When the very first FIBArk downriver race took place in 1949, only six boaters were brave enough to race 57 miles from Salida to Cañon City. Of the six, only one boat finished.
The first race was also the only one at that distance. Switzerland’s Robert Ris and Max Römer won that inaugural race in 7 hours, 18 minutes, 13 seconds.
“It sounds like an ultramarathon with some of the hardest whitewater in the country,” said Ali Gober, FIBArk’s river event coordinator, about the first route. “Some of it’s flat, but some it’s Class 5, and a lot of the harder stuff is at the very end.”
Switzerland’s Heinrich Hunziker was mentored by one of the competitors, Walter Amsler, before riding the Rhone River in Europe. He said Amsler was an adventurer who was a “relaxed, friendly and confident person.”

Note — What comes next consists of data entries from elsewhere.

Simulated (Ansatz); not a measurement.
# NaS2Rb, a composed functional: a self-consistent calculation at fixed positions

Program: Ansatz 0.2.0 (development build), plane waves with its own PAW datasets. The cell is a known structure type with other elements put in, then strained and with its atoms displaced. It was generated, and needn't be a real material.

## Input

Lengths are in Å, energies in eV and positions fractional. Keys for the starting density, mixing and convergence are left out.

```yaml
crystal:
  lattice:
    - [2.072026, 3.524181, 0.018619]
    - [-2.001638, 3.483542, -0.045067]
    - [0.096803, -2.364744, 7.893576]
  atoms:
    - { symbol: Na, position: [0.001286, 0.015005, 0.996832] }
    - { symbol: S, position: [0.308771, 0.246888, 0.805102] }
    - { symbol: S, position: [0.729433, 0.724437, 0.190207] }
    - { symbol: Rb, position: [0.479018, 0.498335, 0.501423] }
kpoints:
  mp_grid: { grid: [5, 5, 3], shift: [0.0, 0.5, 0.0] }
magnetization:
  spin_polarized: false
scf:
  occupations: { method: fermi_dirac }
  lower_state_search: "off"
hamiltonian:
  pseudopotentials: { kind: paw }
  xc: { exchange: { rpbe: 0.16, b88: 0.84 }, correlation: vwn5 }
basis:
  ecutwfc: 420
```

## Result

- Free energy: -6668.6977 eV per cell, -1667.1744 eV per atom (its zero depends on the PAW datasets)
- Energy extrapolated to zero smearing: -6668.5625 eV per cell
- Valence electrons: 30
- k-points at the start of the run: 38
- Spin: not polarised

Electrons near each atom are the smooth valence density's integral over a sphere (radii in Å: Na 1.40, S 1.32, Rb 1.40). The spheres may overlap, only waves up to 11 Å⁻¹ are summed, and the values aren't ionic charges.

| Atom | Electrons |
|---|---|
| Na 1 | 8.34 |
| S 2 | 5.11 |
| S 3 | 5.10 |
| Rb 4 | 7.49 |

Hunziker’s uncle, Emil Bodmer, was an avid whitewater kayaker and an old friend of Amsler. Uncle Migg, as he and his brother Walter called him, had introduced Hunziker to kayaking and later gave them his two-seater Klepper foldboat as a present. Uncle Migg also introduced them to Amsler, who helped them navigate the Rhone.
“He had done the Rhone River before, encouraged us to do it ourselves, gave us his detailed river maps and alerted us to the moderate challenges such as rapids and deep hanging cables from ferries and gravel dredges,” Hunziker said. “His advice was invaluable for us and gave us the courage to make the trip.”
Amsler also showed Hunziker a video about FIBArk, and he recently reminisced about the events from 70 years ago.
“Walter Amsler showed us a movie of the first FIBArk race in 1949, which he had been given by the Denver & Rio Grande Railroad that ran a special train along the river for spectators,” Hunziker said. “It was probably a 16mm film copy, and he showed it to us with his projector. The movie started with showing a field where the competitors prepared their vehicles before the race. There were some canoes and rowboats, but then a fantastic collection of contraptions invented and built to overcome the challenge of the rapids.
“The two Swiss kayakers, Amsler and his friend, looked like unfashionable oddballs in this congregation. They had just learned about the race by accident while touring other rivers in the U.S. and decided to participate.
“The movie then went on to show what happened to the contestants at the most dangerous rapids, where the train stopped. One after another the open boats and novel contraptions failed and had to give up, mostly because of lacking maneuverability or by being swamped. The kayaks with their closed covers, high mobility and ability to right themselves made it through.”
Hunziker said the first FIBArk race showed them the superiority of the kayak for river travel, which they called a “foldboat.”
It wasn’t until later, however, that he got his own.
“The Klepper two-seater was the only boat we had, and was the one we used on our Rhone trip,” he said. “Later I refurbished a one-seat old foldboat, also from my uncle Migg, for myself. I made some major river trips with it in Switzerland and Italy and took it to the U.S., but used it here only for short rides on tame waters.”
Hunziker was born in 1934 in the Swiss city of Aarau and immigrated to the U.S. in 1965.
He liked boating because, he said, “it’s a unique way to discover a country from the back side, the riverside, far from tourism.”
The trip down the Rhone with his brother, who died in 2012, however, was one of his favorites.
“The Rhone trip has always remained our most precious memory of things we did together,” he said.
He also hoped someone would track down the video of the first FIBArk and post it on YouTube.